Friday, August 24, 2007

Grading, Rubrics and Assessment - Oh My!

In the May 2007 Educational Leadership, Rick Stiggins shared this scenario in his article, "Assessment Through the Student's Eyes":

Gail is a 5th grader who gets her math test back with “60 percent” marked at the top. She knows this means another F. So her losing streak continues, she thinks. She's ready to give up on ever connecting with math.

But then her teacher distributes another paper—a worksheet the students will use to learn from their performance on the math test. What's up with this? The worksheet has several columns. Column one lists the 20 test items by number. Column two lists what math proficiency each item tested. The teacher calls the class's attention to the next two columns: Right and Wrong. She asks the students to fill in those columns with checks for each item to indicate their performance on the test. Gail checks 12 right and 8 wrong.

The teacher then asks the students to evaluate as honestly as they can why they got each incorrect item wrong and to check column five if they made a simple mistake and column six if they really don't understand what went wrong. Gail discovers that four of her eight incorrect answers were caused by careless mistakes that she knows how to fix. But four were math problems she really doesn't understand how to solve.

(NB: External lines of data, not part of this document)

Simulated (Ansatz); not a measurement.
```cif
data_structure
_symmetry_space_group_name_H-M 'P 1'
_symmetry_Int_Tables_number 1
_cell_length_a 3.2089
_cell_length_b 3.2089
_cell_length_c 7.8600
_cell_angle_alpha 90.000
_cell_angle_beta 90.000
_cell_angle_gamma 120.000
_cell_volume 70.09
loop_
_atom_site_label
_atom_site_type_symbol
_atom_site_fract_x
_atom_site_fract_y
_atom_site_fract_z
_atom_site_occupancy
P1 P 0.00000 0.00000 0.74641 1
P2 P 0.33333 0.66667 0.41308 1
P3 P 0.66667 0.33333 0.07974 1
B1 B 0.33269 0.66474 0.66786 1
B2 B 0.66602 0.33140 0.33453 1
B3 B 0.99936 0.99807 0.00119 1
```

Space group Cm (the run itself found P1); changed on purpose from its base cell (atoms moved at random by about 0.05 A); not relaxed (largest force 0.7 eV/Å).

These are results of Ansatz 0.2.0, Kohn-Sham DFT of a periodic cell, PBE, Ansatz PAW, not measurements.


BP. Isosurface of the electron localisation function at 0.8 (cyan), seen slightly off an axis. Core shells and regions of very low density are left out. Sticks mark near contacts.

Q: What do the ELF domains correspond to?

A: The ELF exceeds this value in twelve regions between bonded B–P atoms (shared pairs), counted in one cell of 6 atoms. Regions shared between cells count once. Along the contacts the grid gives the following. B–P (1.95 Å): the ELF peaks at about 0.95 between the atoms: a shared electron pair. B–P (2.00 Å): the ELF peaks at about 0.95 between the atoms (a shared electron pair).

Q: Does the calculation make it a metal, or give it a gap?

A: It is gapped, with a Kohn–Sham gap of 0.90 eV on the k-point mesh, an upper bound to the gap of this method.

Next, the teacher goes through the list of math concepts covered item by item, enabling Gail and her classmates to determine exactly what concepts they don't understand. Gail discovers that all four of her wrong answers that reflect a true lack of understanding arise from the same gap in her problem-solving ability: subtracting 3-digit numbers with regrouping. If she had just avoided those careless mistakes and had also overcome this one gap in understanding, she might have received 100 percent. Imagine that! If she could just do the test over . . .



What do you notice about the meaning of "success" in this classroom?

How did this teacher empower the students in her classroom to take responsibility for their success?

What similar things are you planning to do in your classroom this year?